• The Ukraine conflict is not only creating upward pressure on euro area energy prices, but also food and core inflation items. We see upside risks to our base line HICP inflation forecast of 4.7% of ca. 0.5pp in 2022 in light of the latest developments. However, should oil and gas prices stay at elevated levels throughout the rest of the year, inflation rates well in excess of 6% could be on the cards for H2 22.
  • We see downside risks to our 2022 euro area GDP forecast of 4.0% of 0.4-0.5pp, mainly through the adverse hit to consumers from continued high inflation.
  • We think the hit to European exports will be manageable, as trade links to Russia are of small importance for most euro area countries. However, an exclusion of Russia from the SWIFT system could create some wider adverse repercussions to global trade flows, especially for commodities. Sanctions could especially hurt Germany's car sector.
  • Heightened uncertainty could weigh on business sentiment in the short term, but an accelerated implementation of renewable energy and energy efficiency projects as well as defence spending could end up boosting investments.

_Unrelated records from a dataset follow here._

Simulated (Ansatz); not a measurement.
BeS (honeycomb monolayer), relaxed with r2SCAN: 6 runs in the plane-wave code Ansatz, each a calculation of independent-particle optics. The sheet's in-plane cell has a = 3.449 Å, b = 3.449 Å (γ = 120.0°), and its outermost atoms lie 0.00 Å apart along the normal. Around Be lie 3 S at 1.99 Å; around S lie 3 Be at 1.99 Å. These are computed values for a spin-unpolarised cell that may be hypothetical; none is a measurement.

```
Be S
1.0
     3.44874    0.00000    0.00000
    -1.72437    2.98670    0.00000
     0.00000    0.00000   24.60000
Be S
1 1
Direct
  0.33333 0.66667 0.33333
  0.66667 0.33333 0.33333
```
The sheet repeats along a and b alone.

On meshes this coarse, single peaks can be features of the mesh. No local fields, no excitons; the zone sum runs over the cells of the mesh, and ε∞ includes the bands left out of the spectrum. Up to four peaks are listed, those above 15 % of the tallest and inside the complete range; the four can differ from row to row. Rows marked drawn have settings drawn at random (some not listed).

  • Germany has performed a significant policy U-turn and stepped up defence and energy spending, which may open up for a larger political discussion on how these areas should be treated under the upcoming Stability and Growth Pact rules review.
  • Many unknowns remain, especially what role China will play to limit the economic fallout for Russia and the scale of disruptions to gas supply. Europe would most likely survive a large-scale disruption to Russian gas imports in the short-term, but running the economy for several years without Russian gas would likely entail measures to curb demand, with clear disruptions to economic activity.